Friday, January 12, 2007

Growing Episcopal Schism

Last week, our Church held an "All Hands" meeting on the topic of the Anglican/Episcopal schism and the issues of gays in the Church. This meeting did nothing more than to stir up a lot of emotion and set people into camps (thus deepening the schismatic tendencies!). Frankly, I would think the Church would be healthier still if such meetings were never arranged, and people instead focused their energy on their worship.

Our Church is not alone in dealing with this issue. A prominent Falls Church congregation, led by Rev. John Yates, has made national news by leaving the Episcopal Church and seeking allegiance with a conservative African diocese.

Three excellent letters to the Washington Post editor recently addressed this topic, and I will share them here:

The dubious reasoning and out-right rationalization by the Rev. John Yates and Os Guinness in their Jan. 8 op-ed, "Why We Left the Episcopal Church," is as disappointing as it is ironic.

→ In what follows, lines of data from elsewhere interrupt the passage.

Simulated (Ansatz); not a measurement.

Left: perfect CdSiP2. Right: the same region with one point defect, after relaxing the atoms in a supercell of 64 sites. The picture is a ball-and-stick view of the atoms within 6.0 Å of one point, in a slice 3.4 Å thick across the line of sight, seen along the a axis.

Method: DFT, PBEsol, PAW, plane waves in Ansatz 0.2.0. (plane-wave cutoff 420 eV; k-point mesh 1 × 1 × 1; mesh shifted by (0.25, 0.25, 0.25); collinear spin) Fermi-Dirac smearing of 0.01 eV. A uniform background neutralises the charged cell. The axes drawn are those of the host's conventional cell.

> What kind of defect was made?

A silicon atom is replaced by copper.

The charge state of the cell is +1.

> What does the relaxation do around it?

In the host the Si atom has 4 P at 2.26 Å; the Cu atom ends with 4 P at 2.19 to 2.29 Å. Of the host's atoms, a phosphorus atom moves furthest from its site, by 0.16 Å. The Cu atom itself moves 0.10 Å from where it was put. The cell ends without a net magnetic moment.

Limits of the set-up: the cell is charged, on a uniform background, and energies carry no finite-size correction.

If the collective issue for those who split is with the lack of faithfulness to Scripture, the Episcopal Church as a whole is in trouble, because without such "evolution" in thought the Church of England wouldn't even exist. Further, the call to Old Testament and New Testament adherence is left incomplete, as the Rev. Yates and Mr. Guinness didn't tell us to which sections we should be subscribing with such faith.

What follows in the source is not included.